Juarez Is The Most Dangerous Place for Women

RUTH MUSTUS
 


 

"We are a very wealthy country...a country that can go to places like Iraq and Afghanistan and help women regain their status, but we can't seem to do anything about the killing of hundreds of women five minutes from our borders,"

—California State Rep. Hilda Solis

 

 

Despite being across the border from El Paso, Texas, rated the third safest city in America, Juarez is the most dangerous place for a woman in the Americas. Since 1993, there have been some 370 murdered women and more than 500 missing women in Ciudad, Juarez, and the neighboring state of Chihuahua, according to a 2003 Amnesty International investigation, "Mexico: Intolerable Killings: 10 years of abductions and murder of women in Ciudad Juarez and Chihuahua.”

The majority of these crimes have not yet been solved. Amnesty International reported that of the 370 murder victims, at least 137 were sexually assaulted. The report also said Mexican police have still not identified an additional 75 bodies because of lack of evidence, citing animal interference. Victims as young as six have been raped and tortured, their bodies dumped in abandoned areas, old cemeteries and the desert. Others have simply disappeared without a trace.

The victims share many common characteristics, young, with dark features and long hair, according to the Amnesty International report. Many are factory workers in the hundreds of Maquila factories, assembly plants that have sprung up in the area since The North American Free Trade Agreement. Because they can be paid less, the majority of workers are rural, migrant women, willing to undergo poor working conditions. Poverty, isolation, and work shifts that end in the middle of the night make them easy targets, the report said.

Organizations Work to Bring Attention to the Issue

“Nuestras Hijas de Regreso a Casa/ Bring Back Our Daughters” was formed to bring attention to this issue and appeal to the Mexican government to act. A statement on their website reads, “Every week at least one woman disappears from Ciudad Juarez, and then nothing is ever heard from her again, unless her kidnappers decide to leave her somewhere to be found without life, evidently brutally tortured and murdered, cruelly raped, sometimes mutilated or burned.”
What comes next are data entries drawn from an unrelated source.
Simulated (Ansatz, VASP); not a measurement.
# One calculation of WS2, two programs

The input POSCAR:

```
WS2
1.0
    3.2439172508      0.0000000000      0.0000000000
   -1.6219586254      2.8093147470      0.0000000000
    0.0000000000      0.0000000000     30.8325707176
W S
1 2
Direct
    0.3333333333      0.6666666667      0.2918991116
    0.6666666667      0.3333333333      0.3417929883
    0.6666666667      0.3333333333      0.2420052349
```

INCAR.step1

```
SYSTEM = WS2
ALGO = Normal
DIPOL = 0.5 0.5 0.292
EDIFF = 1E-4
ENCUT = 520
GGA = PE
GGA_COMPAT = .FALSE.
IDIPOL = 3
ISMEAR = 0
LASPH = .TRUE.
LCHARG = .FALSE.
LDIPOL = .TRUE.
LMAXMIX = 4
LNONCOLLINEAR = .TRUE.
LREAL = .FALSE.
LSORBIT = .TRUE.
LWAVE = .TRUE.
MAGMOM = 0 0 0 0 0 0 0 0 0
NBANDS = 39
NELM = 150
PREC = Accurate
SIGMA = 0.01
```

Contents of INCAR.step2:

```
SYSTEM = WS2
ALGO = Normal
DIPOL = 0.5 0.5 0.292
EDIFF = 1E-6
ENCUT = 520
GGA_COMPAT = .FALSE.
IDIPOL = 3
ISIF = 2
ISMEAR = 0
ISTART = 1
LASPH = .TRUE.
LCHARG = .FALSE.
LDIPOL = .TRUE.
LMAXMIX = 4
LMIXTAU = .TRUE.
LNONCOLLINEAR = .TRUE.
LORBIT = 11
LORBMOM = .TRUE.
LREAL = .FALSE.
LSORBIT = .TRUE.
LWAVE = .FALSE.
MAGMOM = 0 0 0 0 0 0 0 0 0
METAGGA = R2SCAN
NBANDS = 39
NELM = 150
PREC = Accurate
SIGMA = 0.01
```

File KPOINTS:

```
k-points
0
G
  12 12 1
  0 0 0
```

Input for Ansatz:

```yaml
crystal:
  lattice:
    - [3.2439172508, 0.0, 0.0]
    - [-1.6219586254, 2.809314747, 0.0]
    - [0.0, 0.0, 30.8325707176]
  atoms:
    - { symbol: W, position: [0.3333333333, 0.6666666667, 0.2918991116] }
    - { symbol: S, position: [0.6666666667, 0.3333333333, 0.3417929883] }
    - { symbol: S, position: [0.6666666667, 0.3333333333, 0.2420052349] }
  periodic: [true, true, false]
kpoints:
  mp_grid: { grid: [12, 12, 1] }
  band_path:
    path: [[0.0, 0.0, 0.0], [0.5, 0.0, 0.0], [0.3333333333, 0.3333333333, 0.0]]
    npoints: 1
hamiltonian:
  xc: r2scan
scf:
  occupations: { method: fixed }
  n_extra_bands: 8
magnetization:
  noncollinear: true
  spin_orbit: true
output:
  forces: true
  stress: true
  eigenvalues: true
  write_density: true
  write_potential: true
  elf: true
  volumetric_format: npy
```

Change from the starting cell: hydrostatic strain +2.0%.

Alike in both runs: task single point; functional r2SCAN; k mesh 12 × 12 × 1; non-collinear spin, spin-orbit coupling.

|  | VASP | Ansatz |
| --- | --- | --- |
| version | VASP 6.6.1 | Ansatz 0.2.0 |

The organizations, “Justicia para nuestras hijas,” “Operacion Digna,” and “Nuestras Hijas de Regreso a Casa,” joined together in 2003 in an on-line demonstration against the Mexican government and the Supreme Court of the state of Chihuahua petitioning them to “stop the femizide.”

Mexican authorities have made very few inroads, despite international pressure. Mexican Federal Attorney General Macedo de la Concha has attributed the deaths to pornography rings, religious cults and organ-trafficking

Women Speak Out Against the Mexican Government

In an address in early March at the Monterrey Institute of International studies, Patricia Cervantes Pertenece, whose daughter Neyra, was kidnapped and murdered said, “My government is so corrupt and are [sic] hiding the truth to protect others—they won’t even try and solve these killings. There is no justice. As a mother, I cannot accept that. “


"There are shameful activities going on when police flat out are not doing their jobs...," said Rep. Hilda Solis, D-Los Angeles in a March 27 Monterey County Herald news story. "We are a very wealthy country...a country that can go to places like Iraq and Afghanistan and help women regain their status, but we can't seem to do anything about the killing of hundreds of women five minutes from our borders," Solis said.

In response to the injustices perpetrated against women globally, the World March of Women adopted the Women’s Global Charter for Humanity on Dec. 10, 2004, in Kigali, Rwanda. Their mandate is to address the issues of oppression, inequality, exploitation and discrimination. It began in 1998 as a response to eliminate poverty and violence against women around the globe. This charter has been circulated in 163 countries and territories by the approximately 6000 groups that participate in the World March of Women.

The charter will be in the United States from April 28 – 30, 2005.